October 30, 2014
A lack of suitably qualified volunteers means there will be no Australian Army Cadet Unit based at Wondai in 2015.
The sad news was broken to cadets, parents and RSL Sub-Branch members at a packed meeting held in the Anzac Room at the Kingaroy RSL Club on Tuesday night.
Instead, the cadets – who come from Kumbia, Kingaroy, Wondai, Murgon and the Central Burnett – will be offered the opportunity to join the 177 Australian Cadet Unit that meets at Nanango State High School.
The meeting, chaired by Lieutenent-Colonel (AAC) Leigh Eagle from Brisbane, was told 135 ACU at Wondai had 35 cadets at present, although five were expected to leave next year; 177 ACU at Nanango has 23 members but this is expected to drop to 20 next year.
However, despite having more cadets on the books, and a better parade facility, the Wondai unit cannot continue.
Current officer-in-charge Captain (AAC) Peter Schneidewin has relocated to Toowoomba and no replacement has stepped forward.
Captain (AAC) Liane Kerr, who runs the Nanango unit, cannot take over Wondai because she lives too far away.
And even if a volunteer agreed right now to take on the role, there would be a minimum of 12 months training required before they could slot into the position.
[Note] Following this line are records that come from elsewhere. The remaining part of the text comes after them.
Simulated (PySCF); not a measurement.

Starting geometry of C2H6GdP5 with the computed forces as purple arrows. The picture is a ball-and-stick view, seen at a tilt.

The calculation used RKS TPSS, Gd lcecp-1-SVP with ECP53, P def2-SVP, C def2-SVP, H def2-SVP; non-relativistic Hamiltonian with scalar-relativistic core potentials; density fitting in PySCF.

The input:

Suggestions the two units combine and relocate to Kingaroy were discussed, but Lt-Col Eagle said to get a new base started from scratch could take at least 18 months.
“The reality is Wondai is not going to kick off in the New Year. November 29 will be the last training day until further notice,” she said.
Lt-Col Eagle said after discussions, a proposal had been developed for the Nanango unit to be expanded by 30 places, with these offered to the former Wondai cadets. The cadets would transfer across and keep their rank.
Capt Kerr had agreed to this, she said, so long as more volunteers also stepped forward to help her at Nanango.
The facility at Nanango State High School would also have to be expanded.
Lt-Col Eagle said she would put forward a submission recommending the Wondai unit be “put on hold” on for 12 months, providing the hope that the unit could be restarted if someone who was AAC command-qualified became available.